NASA's Mission to Pluto and the Kuiper Belt
May 1, 2008
As you read these words, the New Horizons spacecraft remains in a long period of almost continuous hibernation, which began on Feb. 21 and stretches until Sept. 2. During this time the spacecraft will fly from nine to almost 11 times as far from the Sun as the Earth is, covering more than 300 million more kilometers! Except for two weeks of high activity that begins May 20, the spacecraft is running on its own, and doing little besides reporting its status each Monday and delivering a brief telemetry report most Thursdays. These contacts have shown that things are going well: all of the weekly status reports (technically called “beacon tones”) have been green, and all of the telemetry passes have indicated that the spacecraft is performing well.
New Horizons, with its golden Mylar thermal covering, goes through preflight preparations at NASA’s Kennedy Space Center.
(Click for larger image)
Although our spacecraft has been hibernating, our ground and science teams are anything but quiescent.
Planning for the Pluto encounter is in full swing. Our goal is to complete the near-encounter sequence design and testing within a year, so that we can conduct a full rehearsal on New Horizons in mid-2009. In fact, just this week we completed an Encounter Requirements Review to verify that, before we begin designing the detailed encounter sequences, we have a complete list of every scientific and navigation activity that we plan to conduct during the encounter. In June we will conduct an Encounter Feasibility Review, in which detailed encounter plans will be tested against dozens of ground and spacecraft constraints – such as power, data storage and available fuel – to ensure that each aspect of those plans is feasible. We’ll follow that review with a Preliminary Design Review in August, after which detailed sequence building will get under way.
Large antennas like this one in Canberra, Australia, form the Deep Space Network (DSN) that NASA uses to track missions beyond Earth orbit. In addition to transmitting commands and receiving telemetry from New Horizons, this particular antenna will be used on July 14, 2015, to generate the radio occultation signal that our spacecraft will use to probe the temperature and pressure of Pluto’s atmosphere.
July 2015 may be seven years away, but with our need to reduce our team size and budget after 2009, New Horizons must complete its encounter planning, ground testing, and a full dress rehearsal on the spacecraft barely more than one year from now!
The New Horizons team is also busy planning sequences for this fall’s spacecraft and instrument checkout period, which will run from Sept. 2 to mid-November. In addition to the annual tests, this fall’s activities will also include uplinking new command and data handling, guidance/navigation, and fault protection software that resolves several dozen minor bugs and provides new capabilities that will improve our ability to perform at Pluto and in the Kuiper Belt. The team is nearly finished building and beginning to test “NHOPS II,” our second (and long desired) backup New Horizons spacecraft simulator, which will be operational at the Johns Hopkins Applied Physics Lab (APL) by late summer.
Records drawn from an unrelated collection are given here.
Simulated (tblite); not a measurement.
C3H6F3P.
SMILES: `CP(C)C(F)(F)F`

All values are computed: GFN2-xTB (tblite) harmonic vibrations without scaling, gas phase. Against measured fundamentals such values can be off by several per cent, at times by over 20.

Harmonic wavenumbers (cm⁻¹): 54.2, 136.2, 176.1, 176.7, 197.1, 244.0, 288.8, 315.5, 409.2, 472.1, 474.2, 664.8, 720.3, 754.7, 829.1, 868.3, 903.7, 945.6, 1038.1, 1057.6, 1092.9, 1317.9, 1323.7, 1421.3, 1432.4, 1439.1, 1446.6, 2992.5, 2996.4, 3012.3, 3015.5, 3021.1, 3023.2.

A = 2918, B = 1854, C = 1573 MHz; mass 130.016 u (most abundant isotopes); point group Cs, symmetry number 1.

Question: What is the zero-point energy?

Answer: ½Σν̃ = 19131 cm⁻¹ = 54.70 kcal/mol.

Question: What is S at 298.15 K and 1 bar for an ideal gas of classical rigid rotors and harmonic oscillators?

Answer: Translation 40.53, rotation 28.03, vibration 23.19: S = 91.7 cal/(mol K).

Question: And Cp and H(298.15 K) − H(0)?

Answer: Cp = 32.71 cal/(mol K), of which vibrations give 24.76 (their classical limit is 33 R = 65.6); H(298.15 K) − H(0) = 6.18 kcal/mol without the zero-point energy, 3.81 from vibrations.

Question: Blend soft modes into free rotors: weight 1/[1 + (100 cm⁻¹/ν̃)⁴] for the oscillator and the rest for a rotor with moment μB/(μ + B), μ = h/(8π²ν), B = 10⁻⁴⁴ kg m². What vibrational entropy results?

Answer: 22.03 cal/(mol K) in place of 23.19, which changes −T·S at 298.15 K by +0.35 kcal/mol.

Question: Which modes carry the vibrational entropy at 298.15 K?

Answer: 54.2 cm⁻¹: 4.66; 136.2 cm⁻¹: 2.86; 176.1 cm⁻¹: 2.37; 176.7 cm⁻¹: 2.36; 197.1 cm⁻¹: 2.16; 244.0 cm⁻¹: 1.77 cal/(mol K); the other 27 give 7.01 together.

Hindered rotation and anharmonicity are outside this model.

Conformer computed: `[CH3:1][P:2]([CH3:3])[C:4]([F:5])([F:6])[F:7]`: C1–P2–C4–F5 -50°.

I mentioned our plan to wake up New Horizons for a couple of weeks beginning on May 20; the main reason for the wake-up is to reposition the spacecraft antenna to account for the motion of Earth around the Sun. We have to do this several times each year, and we use it as an opportunity to combine important activities that need to occur between annual checkouts.
This time, spacecraft activities will include navigation ranging tests that mimic Pluto operations; spacecraft tracking; downlinking data that the Venetia Burney Student Dust Counter instrument has collected this year; a "bug fix" software upload and subsequent test of the SWAP solar wind plasma instrument; and an upload of the spacecraft command sequence that will guide New Horizons from June 3 to Sept. 5.
Bon Voyage, Jo-Anne!
The last thing I’ll mention is that our project secretary, Jo-Anne Kierzkowski, retired a couple of weeks ago. JoAnne worked at APL for many years, and had been with the New Horizons project since our team formed in December 2000.
Jo-Anne provided us with expert project coordination, from the start of our proposal writing, through spacecraft design, build, test and launch, and the first 1.5 billion kilometers of travel toward Pluto. Although she isn’t going far and will be celebrating with us at the Pluto encounter in 2015, we will miss her work and her cheerful smile every day in between.
Well, that catches you up with where New Horizons is and what the spacecraft and project team have been doing. I’ll be back with more news soon. In the meantime, keep on exploring, just like we do!